Burial alive or premature burial was the practice of burying a living individual in a grave. There, they would be left to suffocate due to lack of air or else were provided with an airway and left to die of dehydration and the sheer terror of being buried alive.

Tacitus describes one of the earliest instances of living burial in his ‘Germania.’ Amongst the Germanic tribes, anyone convicted of a dishonorable or shameful act was tied to a wicker hurdle and then forced face down into the mud. Dirt was then heaped upon them until they were completely buried. Tacitus said this was because the Germans believed crime should be exposed, but infamy concealed.

Later generations took this premise very much to heart, as crimes punished by premature burial were indeed infamous. Those convicted of the rape of a virgin in the thirteenth century Bavaria under the Schwabenspiegel Law were buried alive. So were those guilty of Infanticide. The Berlinisches Stadtbuch records that between 1412 and 1447, ten women were buried alive for this crime.
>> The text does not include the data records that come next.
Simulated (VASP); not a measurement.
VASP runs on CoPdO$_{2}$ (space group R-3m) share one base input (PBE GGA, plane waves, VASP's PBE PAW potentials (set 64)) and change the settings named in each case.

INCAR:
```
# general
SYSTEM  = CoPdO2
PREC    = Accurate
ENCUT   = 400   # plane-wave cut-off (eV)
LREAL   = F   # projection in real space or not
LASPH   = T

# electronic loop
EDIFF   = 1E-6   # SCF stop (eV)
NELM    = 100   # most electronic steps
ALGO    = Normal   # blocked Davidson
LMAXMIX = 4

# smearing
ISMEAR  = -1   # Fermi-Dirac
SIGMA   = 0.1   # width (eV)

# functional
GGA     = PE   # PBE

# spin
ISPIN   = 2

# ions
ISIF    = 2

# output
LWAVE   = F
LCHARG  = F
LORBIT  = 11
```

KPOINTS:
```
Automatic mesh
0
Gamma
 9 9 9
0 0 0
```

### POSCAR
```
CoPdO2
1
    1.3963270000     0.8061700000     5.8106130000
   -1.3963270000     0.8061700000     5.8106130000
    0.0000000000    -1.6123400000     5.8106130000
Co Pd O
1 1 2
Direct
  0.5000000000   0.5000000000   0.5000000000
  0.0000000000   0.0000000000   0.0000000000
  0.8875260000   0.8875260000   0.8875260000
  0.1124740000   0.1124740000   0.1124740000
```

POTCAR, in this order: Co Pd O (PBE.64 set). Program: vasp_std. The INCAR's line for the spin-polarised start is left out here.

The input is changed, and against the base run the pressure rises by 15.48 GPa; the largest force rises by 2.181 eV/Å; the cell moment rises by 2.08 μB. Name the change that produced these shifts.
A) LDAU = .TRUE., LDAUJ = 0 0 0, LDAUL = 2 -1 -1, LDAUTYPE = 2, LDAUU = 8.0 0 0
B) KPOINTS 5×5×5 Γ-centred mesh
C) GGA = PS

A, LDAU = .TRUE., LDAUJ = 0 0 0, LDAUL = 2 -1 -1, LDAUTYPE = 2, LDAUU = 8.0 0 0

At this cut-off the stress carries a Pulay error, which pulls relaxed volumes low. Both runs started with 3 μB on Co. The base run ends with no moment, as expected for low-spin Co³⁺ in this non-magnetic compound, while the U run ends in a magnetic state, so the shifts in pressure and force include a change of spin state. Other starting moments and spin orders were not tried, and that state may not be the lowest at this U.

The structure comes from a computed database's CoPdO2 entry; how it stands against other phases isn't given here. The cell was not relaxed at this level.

Lawyer and travel writer Eduard Osenbruggen, in his History of Germany, described the demise of one such woman in Ensisheim in 1570. The woman was placed in the grave between two layers of thorns. A bowl was placed over her face, fitted with a reed so that she could breathe once buried. Then, the executioner jumped on her torso three times before covering her with earth.

However, elsewhere in Europe, women guilty of not so outrageous crimes risked premature burial. In fourteenth-century Denmark, Queen Margaret I decreed adulterous women should be buried alive. In Augsburg, Germany in 1505, a 13-year-old girl and a female cook convicted of murdering their master were buried alive under the gallows where their male accomplice, a 12-year-old boy had been beheaded for the same crime. Nuremberg in Germany also punished certain kinds of theft with premature burial- until, in 1515, this was deemed too extreme a penalty and it was replaced in the statutes by drowning.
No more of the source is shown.